It was a beautiful warm Autumn day last Sunday so we decided to head to the Sutton Salt Lake near Middlemarch. The hour long easy walk around the Sutton Salt Lake is a great way to enjoy the tranquility and natural history of this stunning landscape.
Sutton Salt Lake is New Zealand’s only inland salt lake, with water about half as salty as seawater. With no outlet, The lake has concentrated salts from surrounding soils as it is repeatedly filled, evaporated and refilled. Nestled amongst the spectacular parallel rock tor ridges of Sutton, with a backdrop of the Rock and Pillar Range, the lake (approximately 8 ha) occupies an enclosed shallow basin in the schist rock landscape.

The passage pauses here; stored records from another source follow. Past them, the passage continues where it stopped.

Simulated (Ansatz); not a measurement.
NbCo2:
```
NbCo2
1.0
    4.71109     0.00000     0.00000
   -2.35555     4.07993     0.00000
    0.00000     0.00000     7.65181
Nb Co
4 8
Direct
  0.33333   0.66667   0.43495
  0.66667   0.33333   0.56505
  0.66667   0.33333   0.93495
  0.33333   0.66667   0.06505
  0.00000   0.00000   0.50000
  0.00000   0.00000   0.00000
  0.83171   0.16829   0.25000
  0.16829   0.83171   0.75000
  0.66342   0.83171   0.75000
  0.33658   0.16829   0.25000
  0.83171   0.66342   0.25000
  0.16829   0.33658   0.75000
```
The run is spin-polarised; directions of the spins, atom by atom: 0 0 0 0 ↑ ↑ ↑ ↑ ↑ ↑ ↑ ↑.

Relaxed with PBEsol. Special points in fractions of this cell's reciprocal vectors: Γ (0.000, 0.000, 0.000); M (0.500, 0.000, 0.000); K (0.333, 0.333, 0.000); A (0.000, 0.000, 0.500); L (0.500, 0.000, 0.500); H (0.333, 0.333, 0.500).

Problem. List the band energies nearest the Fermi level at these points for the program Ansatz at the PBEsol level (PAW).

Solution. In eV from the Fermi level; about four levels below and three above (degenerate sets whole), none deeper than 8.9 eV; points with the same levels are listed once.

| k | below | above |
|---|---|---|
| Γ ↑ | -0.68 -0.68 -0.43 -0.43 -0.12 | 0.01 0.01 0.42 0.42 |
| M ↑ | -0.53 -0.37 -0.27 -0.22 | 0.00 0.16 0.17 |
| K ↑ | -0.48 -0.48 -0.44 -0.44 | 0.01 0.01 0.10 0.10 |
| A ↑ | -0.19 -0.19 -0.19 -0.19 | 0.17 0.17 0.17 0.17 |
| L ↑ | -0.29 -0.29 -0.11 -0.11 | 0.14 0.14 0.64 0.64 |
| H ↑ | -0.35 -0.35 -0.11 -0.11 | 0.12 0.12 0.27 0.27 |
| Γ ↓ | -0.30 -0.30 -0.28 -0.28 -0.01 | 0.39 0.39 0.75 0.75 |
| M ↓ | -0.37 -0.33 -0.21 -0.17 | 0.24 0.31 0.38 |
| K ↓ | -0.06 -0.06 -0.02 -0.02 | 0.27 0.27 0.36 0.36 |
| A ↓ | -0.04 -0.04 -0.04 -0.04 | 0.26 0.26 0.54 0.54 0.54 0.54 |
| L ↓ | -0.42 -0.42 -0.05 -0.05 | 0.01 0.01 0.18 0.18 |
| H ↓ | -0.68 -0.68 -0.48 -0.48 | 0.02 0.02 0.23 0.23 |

The area was once part of Gladbrook Station which covered 14,000 hectares. It extended over the Rock and Pillar Range to Patearoa and down the southern side of the Taieri River almost as far as Outram. The station was established in 1872. On seasonal journeys Maori used the high ground of this area as a route to Central Otago, avoiding swamps on the plains.
These aren’t our footprints heading into the lake but they looked like people foot prints. The cloud formation in the background over the Rock and Pillar range is called the Taieri Pet caused when a westerly wind is forced up over the range. The Rock and Pillar range in the background and beyond that the Maniototo.
As you can see the lake isn’t very deep. The path back down to the car park. From here we had lunch at Quench cafe in Middlemarch then drove to Hindon Station in the Taieri Groge – see post
Drive south of Dunedin to Outram and take SH87, heading towards Middlemarch. Turn left onto Kidds Roadd before you cross the railway line at Sutton. The reserve entrance is about 2.5 km along Kidds Road, on the left.